It will be appreciated that the above embodiments have been disclosed by way of example only. Other variants or use cases may become apparent to a person skilled in the art once given the disclosure herein. The scope of the present disclosure is not limited by the above-described embodiments, but only by the accompanying claims.

Claims

1. A computer-implemented method comprising:

receiving a first input associated with a first entity at a first level of a hierarchy;

receiving a second input associated with a second entity at a second level of the hierarchy, the second entity linked to the first entity within the hierarchy;

generating a first low-dimensional feature representation based on the first input, the first low-dimensional feature representation representing the first entity; and

generating a second low-dimensional feature representation based on the first input, the second input and the first low-dimensional feature representation, the second low-dimensional feature representation representing the second entity.

2. A computer-implemented method according to claim 1, wherein the hierarchical system is a security management system, the method comprising:

generating a security classification output using a security model applied to the second low-dimensional feature representation; and

causing a security action to be performed based on the security classification output.

3. A computer-implemented method according to claim 2, wherein the security classification output comprises:

a recommended action associated with the second entity,

a grade associated with the second entity, or

a further entity of the second level of the security management system for review.
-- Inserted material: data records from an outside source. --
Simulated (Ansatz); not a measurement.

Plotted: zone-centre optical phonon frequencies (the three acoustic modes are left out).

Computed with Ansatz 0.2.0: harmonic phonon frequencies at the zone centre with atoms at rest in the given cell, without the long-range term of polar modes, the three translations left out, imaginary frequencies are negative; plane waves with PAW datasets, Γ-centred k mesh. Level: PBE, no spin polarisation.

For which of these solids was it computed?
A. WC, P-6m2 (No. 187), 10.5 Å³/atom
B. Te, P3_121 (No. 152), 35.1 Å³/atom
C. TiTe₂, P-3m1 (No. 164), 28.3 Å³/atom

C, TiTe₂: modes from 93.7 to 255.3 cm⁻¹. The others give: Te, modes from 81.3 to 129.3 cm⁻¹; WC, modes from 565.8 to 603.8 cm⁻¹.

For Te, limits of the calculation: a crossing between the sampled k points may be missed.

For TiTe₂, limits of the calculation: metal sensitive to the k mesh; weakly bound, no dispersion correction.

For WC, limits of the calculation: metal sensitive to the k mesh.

4. A computer-implemented method according to claim 2, wherein causing the security action to be performed comprises providing the security classification output to a computer system monitored by the security management system, the computer system configured to perform a mitigating action in relation to the second entity based on the security classification output.

5. A computer-implemented method according to claim 2, wherein the security model is a multi-task multi-class machine learning model comprising a plurality of sub-models, each sub-model trained to generate a security classification output in relation to a different respective security task.

6. A computer-implemented method according to claim 2, comprising:

receiving a third input relating to a third entity of the security management system at a third level of the hierarchy, the third entity being linked to the second entity within the hierarchy;

generating a third low-dimensional feature representation representing the third entity, based on the first input, the second input and the third input, and the first low-dimensional feature representation and second low-dimensional feature representation.

7. A computer-implemented method according to claim 6, further comprising:

generating in the security model based on the third low-dimensional feature representation a second security classification output in association with the third entity and

causing a second security action to be performed based on the second security classification output.

8. A computer-implemented method according to claim 7, wherein generating the third low-dimensional feature representation comprises:

joining the third input with the second input and the first input, resulting in a combined input;

generating based on the combined input a combined numerical representation of the text data, categorical data and/or numerical data of the combined input;

joining the combined numerical representation with the second low-dimensional feature representation associated with the second entity, resulting in a first combined feature representation;

joining the first combined feature representation with the first low-dimensional feature representation associated with the first entity, resulting in a second combined feature representation;

performing dimensionality reduction on the combined feature representation, resulting in a second low-dimensional feature representation.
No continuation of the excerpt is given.